To get into this, I read from the Constitution of the RCP on what democratic centralism is. This is in the section on “Principles of Organization” which include: “The line of the party is decisive,” “Basic orientation—‘Our collectivity is our strength,’” and “Democratic centralism.”

Our collectivity is expressed and realized through the collective functioning of the units and other bodies of the party on the various levels. The entire party is welded together as a chain of knowledge and chain of command on the basis of democratic centralism.

The leadership of the party sets out basic principles and analyses, focuses attention on the key questions before the revolution, and guides the party through rigorous investigation and vigorous discussion of all this. This enables a rich process of wrangling and debate to take place throughout the ranks on a scientific foundation. Once the line is set, everybody enthusiastically carries it out into practice. Both aspects of democratic centralism—the wrangling over line and its unified implementation—are essential to the whole process of knowing and changing the world on the most correct and profound possible basis. The principles of democratic centralism enable the party collectively to not only draw from, and to synthesize, on a scientific basis, the ideas of comrades in the party...but also to learn from the thinking of masses of people outside the party, and to develop and strengthen its ties with them, as an important part of carrying forward the dialectical process of deepening its understanding of reality in interrelation with its ability to lead masses of people to transform reality in a revolutionary way, toward the goal of communism.

One key aspect of democratic centralism is the unified and disciplined functioning of the party, which is grounded in its fundamental unity, in terms of ideological and political line. The disciplined character of the party is also reflected in the following rules of functioning: the individual is subordinate to the collective; the minority is subordinate to the majority; the lower levels are subordinate to the higher levels; and the entire party is subordinate to the National Party Congress, or to the Central Committee chosen by the Party Congress, when the Congress is not in session.

In the discussion, we broke this down further and got into the analogy of a team of scientists. If we all agree on a certain experiment and approach and then someone on the team goes out and carries out a whole different thing, it’ll mess up the results: We won’t learn what we set out to learn and we won’t advance in our ability to change things. With democratic centralism, you’re committed to an overall scientific process, consciously subordinating yourself to that and to what’s needed to actually bring about the emancipation of humanity.

One person raised a question about democracy and was surprised to understand the role of “democracy” in a communist party because we are about getting away from what’s bound up with class rule, and therefore the need for democracy and dictatorship. Someone else spoke to this, that you have to look at what is the content of democracy and the need for that kind of genuine and full debate and discussion over line, in interrelationship with the centralized aspect, its unified implementation... to lead the process to where you actually can get rid of classes and therefore the need for leadership and the need for dictatorships and democracies. (There is a lot of complexity bound up with all this, which I won’t get into in this correspondence, but it was an important part of the discussion. Also, people didn’t realize that BA has been elected as the Chairman of the Party by the Central Committee since its founding, not self-appointed, and I spoke briefly to a point in the Constitution that taking responsibility for the selection of leadership in the Party is akin to taking responsibility for the line of the Party.)

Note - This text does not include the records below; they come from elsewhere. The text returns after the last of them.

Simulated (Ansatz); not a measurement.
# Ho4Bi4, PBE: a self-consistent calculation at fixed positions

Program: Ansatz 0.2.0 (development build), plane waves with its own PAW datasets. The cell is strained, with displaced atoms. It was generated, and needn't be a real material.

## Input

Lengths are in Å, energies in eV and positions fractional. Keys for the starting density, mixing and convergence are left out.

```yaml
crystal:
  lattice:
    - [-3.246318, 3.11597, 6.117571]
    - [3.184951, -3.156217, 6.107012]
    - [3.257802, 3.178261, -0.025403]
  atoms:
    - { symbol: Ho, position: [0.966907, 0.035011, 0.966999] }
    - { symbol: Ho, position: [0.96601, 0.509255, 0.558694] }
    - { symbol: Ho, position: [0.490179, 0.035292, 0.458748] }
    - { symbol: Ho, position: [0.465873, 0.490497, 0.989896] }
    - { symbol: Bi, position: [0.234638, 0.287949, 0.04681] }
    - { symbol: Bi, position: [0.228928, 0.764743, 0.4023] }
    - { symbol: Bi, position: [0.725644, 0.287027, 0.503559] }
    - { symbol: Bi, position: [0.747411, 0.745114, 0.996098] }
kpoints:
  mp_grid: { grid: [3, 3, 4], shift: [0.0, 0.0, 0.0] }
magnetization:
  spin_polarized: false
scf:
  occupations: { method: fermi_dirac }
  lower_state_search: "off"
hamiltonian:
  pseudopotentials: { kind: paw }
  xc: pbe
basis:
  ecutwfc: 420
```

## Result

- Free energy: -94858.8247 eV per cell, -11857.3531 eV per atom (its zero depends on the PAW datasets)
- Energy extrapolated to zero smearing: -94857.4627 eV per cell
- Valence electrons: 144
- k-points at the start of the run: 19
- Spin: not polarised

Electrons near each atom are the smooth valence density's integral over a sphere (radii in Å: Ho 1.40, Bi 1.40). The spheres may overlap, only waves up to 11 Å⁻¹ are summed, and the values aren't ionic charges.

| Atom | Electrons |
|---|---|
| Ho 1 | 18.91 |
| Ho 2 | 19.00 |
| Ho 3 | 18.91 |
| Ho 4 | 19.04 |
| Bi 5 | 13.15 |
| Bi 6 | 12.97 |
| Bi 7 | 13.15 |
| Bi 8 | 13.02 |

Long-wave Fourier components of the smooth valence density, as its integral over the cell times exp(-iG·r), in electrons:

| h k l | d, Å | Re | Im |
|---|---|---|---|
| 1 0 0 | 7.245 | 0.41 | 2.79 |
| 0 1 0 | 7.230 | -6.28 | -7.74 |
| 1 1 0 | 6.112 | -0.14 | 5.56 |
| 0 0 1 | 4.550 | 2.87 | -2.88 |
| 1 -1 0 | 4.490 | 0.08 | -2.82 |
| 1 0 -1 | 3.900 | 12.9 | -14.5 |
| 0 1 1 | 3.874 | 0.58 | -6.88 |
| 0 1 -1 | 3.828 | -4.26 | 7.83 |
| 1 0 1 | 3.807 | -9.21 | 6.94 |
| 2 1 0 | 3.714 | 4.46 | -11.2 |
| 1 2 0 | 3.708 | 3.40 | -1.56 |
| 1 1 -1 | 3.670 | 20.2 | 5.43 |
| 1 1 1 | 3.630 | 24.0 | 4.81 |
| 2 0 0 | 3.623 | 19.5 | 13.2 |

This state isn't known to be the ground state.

Here, people started to talk about what they’re wrangling with about all this. One young woman spoke very honestly about the difficulties of stepping out of your comfort zone. “Work, laziness and generally being comfortable pursuing my life. I haven’t been as willing to accept what I’ve come to know about reality, that this—a real revolution—is what it will take. I guess you can say in some ways, ignorance is bliss. But then you can see what difference it makes, and has made to me and my life, to get into this, to learn so much more about the world and what’s needed. So, I don’t really know what is holding me back. It’s like there’s a part of my brain that stops me from fully jumping in. Maybe it is that individualism and not wanting to subordinate myself to the interests of humanity. Maybe wanting to cling to what’s comfortable. But then you look at that, and what’s comfortable about that when you know that the world is so fucked up?!”

Another young woman spoke to this, drawing on a discussion she’d had over the summer about a piece that we call “the passion paper.” This was written in 2004, in the early stages of the Cultural Revolution within the Revolutionary Communist Party, but was just published in Revolution newspaper last spring: “What the World Needs Now, More Than Anything Else, Is Communists: A Few Reflections on Individual Passion, Self, and the Revolutionary Process.” This young woman talked about how, “for some people, you’re told that the most important thing is pursuing your dreams. But I came to realize that I was following my dreams in a fucked up world, where most people can’t follow their dreams. And once you come to know that, your dream and what it sits on doesn’t hold the same attraction.”

The woman who’d been talking about getting out of her comfort zone also raised the question of fear. That you know you are going up against a powerful force and they have a history of going after revolutionaries.

In speaking to this, someone talked about how his own fear broke down through a process. You come to understand both that all this system has is its repressive violence and that it’s totally illegitimate. He quoted Cornel West in the recent Dialogue with Bob Avakian: “If all you can do is kill me, you’ve got a weak program.” He talked about having been afraid of getting arrested before, but coming to see that is all they have and then see why we had to put ourselves on the line for something far better, he wasn’t afraid anymore.

In coming back to the question of democratic centralism and subordinating the individual to the collective, someone asked how you let go of “your ideas.” “Like if you don’t agree with a part of the line even after debating it out, and you have to let go of the idea that what you think is the most important thing. In this society, we eat individualism for breakfast, lunch, and dinner. How do you let go of that individualism? How do you transform your thinking on this?”

Someone who’d gone through a lot of struggle to rupture with all that individualism, and proceeding from “what made them feel good, and fuck everybody else,” talked about the process they went through. “If you come to understand that this system is what’s fucking everything up and that you need a revolution, then you have to start evaluating things from that perspective. Am I contributing to that, or getting in the way of that? So then you have to examine the content of what you’re upholding. So what if it makes you feel good, if it’s getting in the way of getting free, then I have to rupture with that.”

Someone else picked up on the relationship between science and morality on this question. She talked about the need and basis for scientific certitude in the party’s line: that there is a basis for communism in the world today and it has to be brought about through revolution. This is scientific and, as with any science, it is falsifiable (meaning it can be proven wrong, but hasn’t up to now been proven wrong). “We have to stand on what we know and fight for it, while being open to being proven wrong. So once you come to understand that this revolution is objectively needed, and that holding on to wrong ways you think or things that have felt like important pieces of yourself but won’t contribute to bringing that revolution into being, it’s not so hard to let all that go. Including because you objectively know the world is so fucked up and doesn’t have to be, and that you are not more important than humanity.”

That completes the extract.